Page added on April 24, 2007
PricewaterhouseCoopers analysts forecast that in 2010, one-third of natural gas traded in the world will be liquefied. Meanwhile, Gazprom, a Russian monopoly with ambitions to be a global energy producer, is suffering from a bad shortage of liquefied natural gas (LNG) production and export facilities. The feeling at the company is that this shortage is increasingly damaging its prospects, and its management has lately made some major efforts to develop its own production and export infrastructure for LNG. Gazprom is making preparations to win a sizeable part of the market in order to dominate it by 2030.
LNG projects are being undertaken in response to changes in the gas market, as shown by a debate at the recent Gas Exporting Countries’ Forum in Doha, the capital of Qatar, on April 9-10. Gas producers’ growing desire to join forces is foundering on the absence of a gas market as a platform for joint moves, for example, in price coordination.
Actually, there is no global gas market at present; it is divided into regional segments, including North America, Europe, Asia and South America. Most deliveries are through pipelines, and prices are fixed by long-term contracts, rather than in daily trading. Even in the case of LNG exports, liquefication and deliquefication terminals are so costly to build that export flows cannot be rerouted on short notice, again prompting the use of long-term contracts.

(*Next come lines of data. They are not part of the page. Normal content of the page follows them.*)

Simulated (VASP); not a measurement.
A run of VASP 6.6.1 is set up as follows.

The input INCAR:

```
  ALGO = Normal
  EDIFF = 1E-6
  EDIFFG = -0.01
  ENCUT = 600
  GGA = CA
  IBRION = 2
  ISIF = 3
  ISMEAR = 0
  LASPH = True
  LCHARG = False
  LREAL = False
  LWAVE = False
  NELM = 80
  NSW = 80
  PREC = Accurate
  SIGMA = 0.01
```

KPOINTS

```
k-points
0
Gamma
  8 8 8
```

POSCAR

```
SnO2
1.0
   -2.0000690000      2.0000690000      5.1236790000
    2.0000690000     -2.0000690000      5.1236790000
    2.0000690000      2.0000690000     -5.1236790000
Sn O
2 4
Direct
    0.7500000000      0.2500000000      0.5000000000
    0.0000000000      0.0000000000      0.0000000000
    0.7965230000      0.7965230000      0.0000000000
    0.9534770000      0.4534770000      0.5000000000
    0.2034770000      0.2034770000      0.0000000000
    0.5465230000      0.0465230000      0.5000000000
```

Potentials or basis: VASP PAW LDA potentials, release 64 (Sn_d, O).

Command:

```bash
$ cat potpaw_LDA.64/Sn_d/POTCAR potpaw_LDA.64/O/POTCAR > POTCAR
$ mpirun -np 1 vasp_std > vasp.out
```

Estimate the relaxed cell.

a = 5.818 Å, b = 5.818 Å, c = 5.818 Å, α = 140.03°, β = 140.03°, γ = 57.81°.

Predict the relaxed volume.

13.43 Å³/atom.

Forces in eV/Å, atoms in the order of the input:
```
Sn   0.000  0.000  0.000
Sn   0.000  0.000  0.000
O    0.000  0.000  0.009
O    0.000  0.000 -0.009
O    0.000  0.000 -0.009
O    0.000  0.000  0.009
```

On the other hand, gas exporting countries have called for some thorough structural changes in the markets, above all raising the proportion of liquefied gas in the world gas trade to at least 10-15%.
Increasing the share of LNG in the gas trade would in effect establish a world market. And that share is increasing quickly. World LNG sales in 2005 totalled 188.8 billion cubic metres, accounting for 26.2% of world gas sales (the figure was 3% in 1970).